FORT SMITH — Potluck and prayer brings families together.
When Linda and Kenny Kaelin, parishioners from St. Boniface Church in Fort Smith, visited their friends, Norm and Amy Frische, who moved to Our Lady Queen of Peace Parish in Bethalto, Ill., they attended a Family Rosary Night at the Frische home.
Norm Frische told them, “I think this is a good ministry for you to bring back to St. Boniface. It brings you closer to the people you go to church with and brings families closer.”

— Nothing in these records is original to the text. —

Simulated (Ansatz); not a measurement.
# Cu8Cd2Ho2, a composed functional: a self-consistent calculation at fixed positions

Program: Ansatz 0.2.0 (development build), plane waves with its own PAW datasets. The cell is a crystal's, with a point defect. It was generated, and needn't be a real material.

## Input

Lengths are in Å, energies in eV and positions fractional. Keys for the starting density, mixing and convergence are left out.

When the Kaelins returned home to Fort Smith, they suggested it to five other couples — John and Denise Smith, Mike and Janice Locknar, Art and Pam Gramlich, Ken and Lisa Bobel, and David and Cindy Foss. When the group learned the Frisches had started a Family Rosary Night in Bethalto, they knew that they wanted to participate in the Kaelin’s group.
“The Frisches are unbelievable people. Whatever they start gets imitated,” Lisa Bobel said. “And when they come back to St. Boniface Church to visit, hundreds of people want to see them.”
The six couples and their 14 children began meeting one Saturday night a month in 2000. They are still praying together monthly and have realized many blessings in their lives through the power of prayer.
All of the children participate in their own way. Katherine Kaelin, the youngest at three, sits by her dollhouse holding the child-sized wooden rosary she’d received as an infant, eventually lending it to Art Gramlich for a grownup one.
Katie Gramlich, 10, and Eric Locknar, 13, take turns reading the meditation before each mystery and leading the group in the Our Father.
High school senior Jordan Smith and his girlfriend Rebecca Velez sing a duet, “On Eagle’s Wings,” when the rosary is finished. Everyone participates in listing intentions.
“Sometimes that’s the first clue we get about our children’s concerns,” Pam Gramlich said.
Several children have made rosaries as gifts for their parents. Eric Locknar made his mother a rosary from Job’s Tears, a pearly gray teardrop-shaped seed that grew in his grandma’s garden.
“None of our kids ever say, ’Do we have to go to Rosary Night?’ Denise Smith said. “They invite their friends and don’t mind at all.”
“All 14 kids treat each other like brothers and sisters,” Pam Gramlich added. “They watch out for each other and help one another adjust when they move up to new schools.”
Sometimes the group finds opportunities for community service while they are at prayer.
“After one Rosary Night several members decided to begin serving a special meal to teenagers in the Sebastian County Juvenile Detention Center on the first Friday of every month,” Lisa Bobel said. “And at our last meeting, our older children decided to stuff eggs for St. Boniface Church’s Easter Egg Hunt.”
The monthly meeting has influenced their prayer life at home.
“And it’s affected the way I feel about praying the rosary, ” Pam Gramlich said.
In between shooting hoops, playing on the computer or watching sports on TV, the children shared what Family Rosary Night meant to them.
Twelve-year-old Zach Gramlich, said, “It’s a good time. It’s fun. It’s a big social event and we get to pray the rosary, so it’s serious at some point.”
Eric Locknar said he likes “seeing all my friends, eating and praying for one another.”
Katie Gramlich said, “I like to pray the rosary and to pray for our troops overseas.”
The Family Rosary Night frequently has visitors.
“Everyone is welcome to visit,” Linda Kaelin said. “This is an open group. And we think it would be great if other groups of families gathered together for Rosary Nights in Fort Smith and the rest of the diocese.”